That is, we're still in doWhatYouKnowBest territory. Incidentally, this also means that (1) there's still distance between collection and interpretation, and (2) we're still producing a flat trace. We have basically traded the context magic for construction complexity, which we overcome by adding abstraction without changing all the other pain points of the original netx implementation.

Conversely, if we're using urlgetter, the code is even more abstract (which is not necessarily good):


func ExperimentMain(ctx context.Context, URL string) {
	config := &urlgetter.Config{
		// set possibly as many as 10 fields
	}
	g := urlgetter.Getter{
		Config: config,
		Session: sess,
		Target: URL,
	}
	tk, _ := g.Run(ctx)
	// figure out what happened by looking into the tk (aka TestKeys)
}

With this code, the doWhatYouKnowBest feeling is gone forever. A programmer needs to learn an entirely new API for implementing OONI measurements (unless they want to hack at the netx or netxlite library level).

Crucially, we still have the same post-processing pain we had with netx. There is always a "now let's try to figure out what happened" step that runs over a full trace.

Also, very importantly: debugging was hard with the original netx because of the context magic. Now it is hard because there are many layers of abstraction. If you see a line like:

dialer := netx.NewDialer(config)

It's completely opaque to you what the dialer could be doing. To understand the underlying operation, you need to read the content of the config. The matter becomes even more complex if that config is not just declared in the codebase but is actually generated code, as happens with urlgetter, which generates a Config for netx.

Difficulty in collecting precise observations

Some observations happen at places that are not so easy to collect using decoration. Here is a simple example. Assume we wanted to implement lightweight measurements where we only record which major operation failed (i.e., dialing, DNS lookup, TLS handshake), completely ignoring read/write events and also not bothering ourselves with collecting traces. In this simplified scenario, we could use this decorator:

func (d *Dialer) DialContext(ctx context.Context, network, address string) (net.Conn, error) {
	started := time.Now()
	conn, err := d.Dialer.DialContext(ctx, network, address)
	d.saveConnectEvent(started, network, address, conn, err, time.Now())
	return conn, err
}

However, even in this simplified scenario, a fine catch leads to less than optimal data collection. The address parameter contains an IP address because our wrapper is part of a chain of model.Dialer decorators and is inserted in a point in this chain after we have resolved a domain to IP addresses. However, it would be much more interesting to record also the domain name that caused us to start connecting. For example, it's more powerful to know we're failing to connect to a Cloudflare IP address for a specific domain than not knowing which is the domain for which we're connecting. Yet, we cannot do that using a strict decoration-based approach because of the signature of DialContext and the type chain we build.

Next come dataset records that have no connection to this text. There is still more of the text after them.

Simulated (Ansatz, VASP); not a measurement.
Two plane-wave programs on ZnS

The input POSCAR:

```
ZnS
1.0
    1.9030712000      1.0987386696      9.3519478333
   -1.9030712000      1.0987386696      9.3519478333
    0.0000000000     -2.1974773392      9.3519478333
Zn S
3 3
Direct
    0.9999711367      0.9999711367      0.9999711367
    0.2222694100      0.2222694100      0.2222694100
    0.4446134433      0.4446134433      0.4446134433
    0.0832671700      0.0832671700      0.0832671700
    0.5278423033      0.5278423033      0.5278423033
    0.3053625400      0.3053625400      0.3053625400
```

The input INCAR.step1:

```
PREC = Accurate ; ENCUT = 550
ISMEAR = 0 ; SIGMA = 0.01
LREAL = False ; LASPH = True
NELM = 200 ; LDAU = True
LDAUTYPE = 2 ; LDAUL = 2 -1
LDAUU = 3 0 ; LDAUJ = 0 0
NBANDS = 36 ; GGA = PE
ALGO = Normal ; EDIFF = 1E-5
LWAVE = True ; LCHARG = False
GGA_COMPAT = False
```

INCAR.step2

However, consider what we could do with the context (I'm using a patch syntax to show what needs to change):

 func (d *dialerResolver) DialContext(ctx context.Context, network, address string) (net.Conn, error) {
 	onlyhost, onlyport, err := net.SplitHostPort(address)
 	if err != nil {
 		return nil, err
 	}
 	addrs, err := d.lookupHost(ctx, onlyhost)
 	if err != nil {
 		return nil, err
 	}
 	addrs = quirkSortIPAddrs(addrs)
 	var errorslist []error
 	for _, addr := range addrs {
 		target := net.JoinHostPort(addr, onlyport)
+		trace := ContextWithTraceOrDefault(ctx)
+		started := time.Now()
 		conn, err := d.Dialer.DialContext(ctx, network, target)
+		// XXX: error already wrapped because of how we construct a full dialer,
+		// still we may want to refactor code to make this obvious
+		trace.OnConnect(started, network, onlyhost, target, conn, err)
		if err == nil {
			return conn, nil
		}
		errorslist = append(errorslist, err)
	}
	return nil, quirkReduceErrors(errorslist)
}

The above snippet allows us to collect both the TCP endpoint containing the IP address and the port, i.e., the target variable and the original hostname passed to lookupHost, named onlyhost.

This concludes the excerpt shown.